Theory Bay - What is going on? - I'm Leaving LOLLIPOPS

lucky_kari lucky_kari at yahoo.ca
Wed May 22 22:23:14 UTC 2002


No: HPFGUIDX 39000

Well, after two weeks or so away, Eileen comes back, thinking that 
the very interesting discussions about Neville and memory charms must 
have quieted down. She is contemplating a long, comfy post on the 
idea of sacrifice in regards to the whole discussion. Before she 
begins, however, she notices lights in the Theory Museum. It is night 
and the place should be locked up.... Intrigued, and uncowed by the 
knowledge that she is following in the footsteps of Frank Bryce, she 
heads up to the Museum.

Along the way, she passes the beach, where she sees the Fourth Man 
Hovercraft parked, and more frighteningly, even the BIG BANG 
destroyer. The crews are gone. Even Avery is gone. Worse, the paddles 
are gone. Eileen begins to be a little frightened. 

She tiptoes into the Theory Museum by the backdoor. Then she sees a 
sign, "MC Syposium - Downstairs - Follow the Arrows." 

Downstairs is a sight to behold. There is no-one there, but the place 
is strewn with crackers, cheese whiz, Kool-aid... and wait, black-
olive flavoured Kool-aid? Having had it knocked into her head from a 
very young age that she must carry on the proud tradition of her 
maternal family's obsession with olives (they give each other olive 
products for birthdays), she pours herself a glass, and begins to - 
slowly - sip it.

Upstairs, she can hear faint jabberings. Whoever was here in the 
building does not seem to have left. Then, she picks up a pamphlet?
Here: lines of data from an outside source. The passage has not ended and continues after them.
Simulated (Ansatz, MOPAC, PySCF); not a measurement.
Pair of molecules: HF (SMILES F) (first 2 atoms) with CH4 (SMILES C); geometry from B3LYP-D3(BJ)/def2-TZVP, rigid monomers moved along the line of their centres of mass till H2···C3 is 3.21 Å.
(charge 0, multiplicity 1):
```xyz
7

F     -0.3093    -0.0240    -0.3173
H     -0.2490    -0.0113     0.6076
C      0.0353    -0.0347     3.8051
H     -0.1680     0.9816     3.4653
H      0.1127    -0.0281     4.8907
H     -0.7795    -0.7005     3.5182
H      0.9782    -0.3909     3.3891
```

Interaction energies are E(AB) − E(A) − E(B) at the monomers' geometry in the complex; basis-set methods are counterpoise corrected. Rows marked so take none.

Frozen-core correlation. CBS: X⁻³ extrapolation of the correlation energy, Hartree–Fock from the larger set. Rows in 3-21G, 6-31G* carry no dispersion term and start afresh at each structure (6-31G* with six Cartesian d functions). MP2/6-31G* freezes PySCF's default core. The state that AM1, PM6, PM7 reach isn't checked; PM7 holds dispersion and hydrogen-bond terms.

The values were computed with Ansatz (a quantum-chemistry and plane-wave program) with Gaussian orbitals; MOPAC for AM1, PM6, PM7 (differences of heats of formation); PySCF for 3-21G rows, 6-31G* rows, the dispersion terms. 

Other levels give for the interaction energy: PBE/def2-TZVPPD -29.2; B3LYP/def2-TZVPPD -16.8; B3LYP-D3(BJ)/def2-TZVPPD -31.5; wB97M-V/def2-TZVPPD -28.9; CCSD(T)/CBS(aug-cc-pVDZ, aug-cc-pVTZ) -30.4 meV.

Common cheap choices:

A Memory Charm Symposium? And she missed it? Good grief. Fortunately, 
she notices a small little bird hanging around the premises. A 
Jabberknoll. What luck! With the ruthlessness of the Viking whose 
name bedecks her email address, she strides over and strangles the 
poor little thing. Its feathers will make a nice addition to her 
FEATHERBOA, but she must now concentrate on the sounds of the 
Symposium flowing backwards from the Jabberknoll's mouth.

In the process, she misses some things. She does not have enough time 
to inquire into who Stoned!Harry is, and why he was finally beheaded. 
She only slightly begins to comprehend the parallel universes 
mentioned by certain delegates. And did someone really suggest that 
Avery was the Fourth Man who was Rita Skeeter who was really the 
Weasley's cousin who was Uncle Vernon? No? Well, it's difficult to 
follow those backwards jabberings, sometimes. 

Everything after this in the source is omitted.